Skip to main content

2. CBOR Data Models

CBOR is explicit about its generic data model, which defines the set of all data items that can be represented in CBOR. Its basic generic data model is extensible by the registration of "simple values" and tags. Applications can then create a subset of the resulting extended generic data model to build their specific data models.

Within environments that can represent the data items in the generic data model, generic CBOR encoders and decoders can be implemented (which usually involves defining additional implementation data types for those data items that do not already have a natural representation in the environment). The ability to provide generic encoders and decoders is an explicit design goal of CBOR; however, many applications will provide their own application-specific encoders and/or decoders.

In the basic (unextended) generic data model defined in Section 3, a data item is one of the following:

  • an integer in the range -2^(64)..2^(64)-1 inclusive

  • a simple value, identified by a number between 0 and 255, but distinct from that number itself

  • a floating-point value, distinct from an integer, out of the set representable by IEEE 754 binary64 (including non-finites) [IEEE754]

  • a sequence of zero or more bytes ("byte string")

  • a sequence of zero or more Unicode code points ("text string")

  • a sequence of zero or more data items ("array")

  • a mapping (mathematical function) from zero or more data items ("keys") each to a data item ("values"), ("map")

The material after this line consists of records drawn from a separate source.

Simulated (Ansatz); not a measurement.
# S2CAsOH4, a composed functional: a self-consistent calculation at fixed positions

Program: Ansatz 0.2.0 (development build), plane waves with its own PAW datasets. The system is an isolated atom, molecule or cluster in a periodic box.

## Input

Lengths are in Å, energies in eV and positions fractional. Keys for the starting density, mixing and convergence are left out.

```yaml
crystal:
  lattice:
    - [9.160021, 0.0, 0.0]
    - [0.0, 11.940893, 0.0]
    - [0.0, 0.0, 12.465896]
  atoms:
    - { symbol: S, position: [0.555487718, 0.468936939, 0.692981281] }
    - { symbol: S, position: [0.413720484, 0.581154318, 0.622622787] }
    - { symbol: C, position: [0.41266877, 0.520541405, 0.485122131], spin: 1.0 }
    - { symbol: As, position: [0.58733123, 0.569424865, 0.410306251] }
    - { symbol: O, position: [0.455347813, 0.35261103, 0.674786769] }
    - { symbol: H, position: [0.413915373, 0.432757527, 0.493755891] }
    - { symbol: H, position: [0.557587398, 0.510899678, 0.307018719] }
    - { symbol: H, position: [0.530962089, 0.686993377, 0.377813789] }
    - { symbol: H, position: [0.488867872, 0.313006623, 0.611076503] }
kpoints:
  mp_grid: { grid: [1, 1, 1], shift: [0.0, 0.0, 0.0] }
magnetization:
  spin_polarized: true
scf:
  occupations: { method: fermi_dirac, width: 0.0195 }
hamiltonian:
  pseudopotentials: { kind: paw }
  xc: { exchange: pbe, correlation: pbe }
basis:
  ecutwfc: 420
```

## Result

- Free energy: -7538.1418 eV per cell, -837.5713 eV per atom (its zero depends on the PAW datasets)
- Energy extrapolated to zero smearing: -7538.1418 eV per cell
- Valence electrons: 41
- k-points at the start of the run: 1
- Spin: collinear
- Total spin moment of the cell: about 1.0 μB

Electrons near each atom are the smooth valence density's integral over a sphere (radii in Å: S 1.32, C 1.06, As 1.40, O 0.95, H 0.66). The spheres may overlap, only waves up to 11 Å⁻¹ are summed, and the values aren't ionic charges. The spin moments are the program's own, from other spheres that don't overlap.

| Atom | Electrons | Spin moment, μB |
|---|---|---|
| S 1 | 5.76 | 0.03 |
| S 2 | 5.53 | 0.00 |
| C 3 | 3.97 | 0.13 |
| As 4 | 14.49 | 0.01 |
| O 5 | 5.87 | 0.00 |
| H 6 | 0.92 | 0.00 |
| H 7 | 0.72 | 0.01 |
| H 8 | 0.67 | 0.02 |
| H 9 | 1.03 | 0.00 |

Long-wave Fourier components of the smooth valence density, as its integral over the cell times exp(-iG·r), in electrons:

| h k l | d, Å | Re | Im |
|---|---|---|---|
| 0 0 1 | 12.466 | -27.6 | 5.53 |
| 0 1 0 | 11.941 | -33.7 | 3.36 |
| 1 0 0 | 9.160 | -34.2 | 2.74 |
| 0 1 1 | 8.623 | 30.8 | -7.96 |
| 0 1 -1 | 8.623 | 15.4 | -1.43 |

  • a tagged data item ("tag"), comprising a tag number (an integer in the range 0..2^(64)-1) and the tag content (a data item)

Note that integer and floating-point values are distinct in this model, even if they have the same numeric value.

Also note that serialization variants are not visible at the generic data model level. This deliberate absence of visibility includes the number of bytes of the encoded floating-point value. It also includes the choice of encoding for an "argument" (see Section 3) such as the encoding for an integer, the encoding for the length of a text or byte string, the encoding for the number of elements in an array or pairs in a map, or the encoding for a tag number.

2.1. Extended Generic Data Models

This basic generic data model has been extended in this document by the registration of a number of simple values and tag numbers, such as:

  • "false", "true", "null", and "undefined" (simple values identified by 20..23, Section 3.3)

  • integer and floating-point values with a larger range and precision than the above (tag numbers 2 to 5, Section 3.4)

  • application data types such as a point in time or date/time string defined in RFC 3339 (tag numbers 1 and 0, Section 3.4)

Additional elements of the extended generic data model can be (and have been) defined via the IANA registries created for CBOR. Even if such an extension is unknown to a generic encoder or decoder, data items using that extension can be passed to or from the application by representing them at the application interface within the basic generic data model, i.e., as generic simple values or generic tags.

In other words, the basic generic data model is stable as defined in this document, while the extended generic data model expands by the registration of new simple values or tag numbers, but never shrinks.

While there is a strong expectation that generic encoders and decoders can represent "false", "true", and "null" ("undefined" is intentionally omitted) in the form appropriate for their programming environment, the implementation of the data model extensions created by tags is truly optional and a matter of implementation quality.

2.2. Specific Data Models

The specific data model for a CBOR-based protocol usually takes a subset of the extended generic data model and assigns application semantics to the data items within this subset and its components. When documenting such specific data models and specifying the types of data items, it is preferable to identify the types by their generic data model names ("negative integer", "array") instead of referring to aspects of their CBOR representation ("major type 1", "major type 4").

Specific data models can also specify value equivalency (including values of different types) for the purposes of map keys and encoder freedom. For example, in the generic data model, a valid map MAY have both "0" and "0.0" as keys, and an encoder MUST NOT encode "0.0" as an integer (major type 0, Section 3.1). However, if a specific data model declares that floating-point and integer representations of integral values are equivalent, using both map keys "0" and "0.0" in a single map would be considered duplicates, even while encoded as different major types, and so invalid; and an encoder could encode integral-valued floats as integers or vice versa, perhaps to save encoded bytes.